Robert Bergman and Alan Hameed: personal and regulatory
concerns about wearable technology will have to be addressed,
including privacy and security
A brief history of wearable technology
Other than spectacles which were invented in the 13th century by Chinese and Japanese scientists, the first real description of wearable technology came in 1665 from the English scientist Robert Hooke, who wrote: “In respect of the senses, is a supplying of their infirmities with instruments, and as it were, the adding of artificial organs to the natural ... and as glasses have highly promoted our seeing, so ’tis not improbable, but that there may be found many mechanical inventions to improve our other senses of hearing, smelling, tasting, and touching.”
A century after these observations by Hooke, the pocket watch arrived in 1762. Then followed the wrist watch in 1907, the first head-mounted displays in the 1960s, the first digital watch and hearing aids in 1972, unconnected multi-function digital watches in the 1990s.
And today there are sometimes connected fitness oriented devices such as fitness bands and always-connected smart watches.

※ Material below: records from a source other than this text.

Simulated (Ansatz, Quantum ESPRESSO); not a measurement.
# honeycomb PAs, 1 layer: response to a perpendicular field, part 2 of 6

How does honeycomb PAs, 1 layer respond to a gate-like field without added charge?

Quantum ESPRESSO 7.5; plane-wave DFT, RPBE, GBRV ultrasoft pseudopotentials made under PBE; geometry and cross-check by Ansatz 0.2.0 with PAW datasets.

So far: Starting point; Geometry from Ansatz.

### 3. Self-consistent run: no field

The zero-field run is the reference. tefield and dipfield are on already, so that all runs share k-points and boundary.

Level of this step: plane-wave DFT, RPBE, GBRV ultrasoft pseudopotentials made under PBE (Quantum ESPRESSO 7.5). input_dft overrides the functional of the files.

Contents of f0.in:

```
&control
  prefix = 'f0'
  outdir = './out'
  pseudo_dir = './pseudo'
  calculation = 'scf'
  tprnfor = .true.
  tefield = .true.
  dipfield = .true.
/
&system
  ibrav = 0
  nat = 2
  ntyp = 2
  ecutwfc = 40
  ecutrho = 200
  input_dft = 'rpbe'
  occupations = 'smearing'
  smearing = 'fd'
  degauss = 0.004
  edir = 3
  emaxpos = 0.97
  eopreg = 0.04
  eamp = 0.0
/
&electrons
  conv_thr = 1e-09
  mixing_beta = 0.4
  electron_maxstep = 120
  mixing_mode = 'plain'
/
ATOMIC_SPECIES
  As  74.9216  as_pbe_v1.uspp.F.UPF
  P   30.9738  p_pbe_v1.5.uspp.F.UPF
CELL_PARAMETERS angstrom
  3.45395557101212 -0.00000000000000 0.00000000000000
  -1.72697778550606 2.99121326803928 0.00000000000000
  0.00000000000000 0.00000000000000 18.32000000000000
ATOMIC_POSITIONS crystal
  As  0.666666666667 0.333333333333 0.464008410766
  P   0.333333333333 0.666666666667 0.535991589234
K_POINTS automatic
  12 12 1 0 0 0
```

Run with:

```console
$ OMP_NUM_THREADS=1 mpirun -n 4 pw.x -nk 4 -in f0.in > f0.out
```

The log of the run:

Wearable technology is not new. What is new is the recent interest and plethora of one-off devices. The market is expected to have a massive impact on human efficiency, business and the wider culture — but standards will be needed before this goal can be realised.
The Open Mobile Alliance is a standards body that has successfully developed open standards for the mobile phone industry, with a strong focus on standardised APIs, data formats and end-to-end application protocols.
The OMA has successfully developed standards for location based services and device management, and has ongoing work on the generic open terminal API framework for interfacing mobile terminals and sensors and exposing the data through terminal APIs including the web environment — using existing browsers — directly to internet browsers.
The OMA will be kicking off an effort to investigate the development of open API and service standards for wearable devices.
This nascent market for wearable technology is clearly user-centric by definition. As such, wearable electronics must be integrated into the user’s daily life, learn from the person’s usage patterns, foster a vibrant application ecosystem tailored to wearable technology, and have the aesthetic appeal of trendy fashions.
In addition, since the end user’s data will now be collected and uploaded directly to the internet, a number of personal and regulatory concerns will have to be addressed.
Privacy: While wearable technology has the potential of delivering value to both consumers and governments, there remain serious concerns about privacy.
Many studies indicate the issue as a major barrier to adoption. Of course by their very design, many of the wearable devices can capture a great deal of personal data about the wearer. The question then becomes, who owns the personal data you generate with the wearable device — you or the business that’s compiling, interpreting and storing that information?
For example, with devices such as Google Glass, hackers could potentially be able to see and hear everything the wearer does.
Fitness bands that monitor and capture information about movement using GPS can provide a malicious user with details about our daily routines and patterns.
Security: As sensors — and not just computing platforms — wearable devices bring a new set of threats, including allowing malicious software an unparalleled look into victims’ lives.
While stealing personal financial information is certainly bad enough, manipulating a heart monitor could be much worse.
Control: Users need to have full control over the data generated — to be able to grant and revoke access to application and services.
Above all the user must have absolute control over what type of information can be captured and shared with applications and third parties.
From the end user’s perspective, the ultimate value of these devices will come from the integration of data that is captured from sensors and the services that are provided. The integration should take place close to the device on a platform such as a mobile phone.
The technology needs to perform its primary function reliably, seamlessly integrate with the user’s lifestyle and provide valuable insights that would not have occurred without the product.
Most market analysts agree that the current state of the wearable technology market is fragmented — fragmented by technology, geography, form factor, application area and software architecture.
In order to integrate information from multiple sensors and derive real value for the end user, there will have to be a concerted industry effort to standardise data formats as well as service level interfaces or APIs — with a focus on device APIs.
Robert Bergman, CEO and president of Southwest Management Technology, recently retired from 28 years as a strategic planner for Intel, which he represented at the GSM Association, the OMA board of directors, OneM2M and IEEE. Alan Hameed is director of the wireless development division of Fujitsu Network Communications.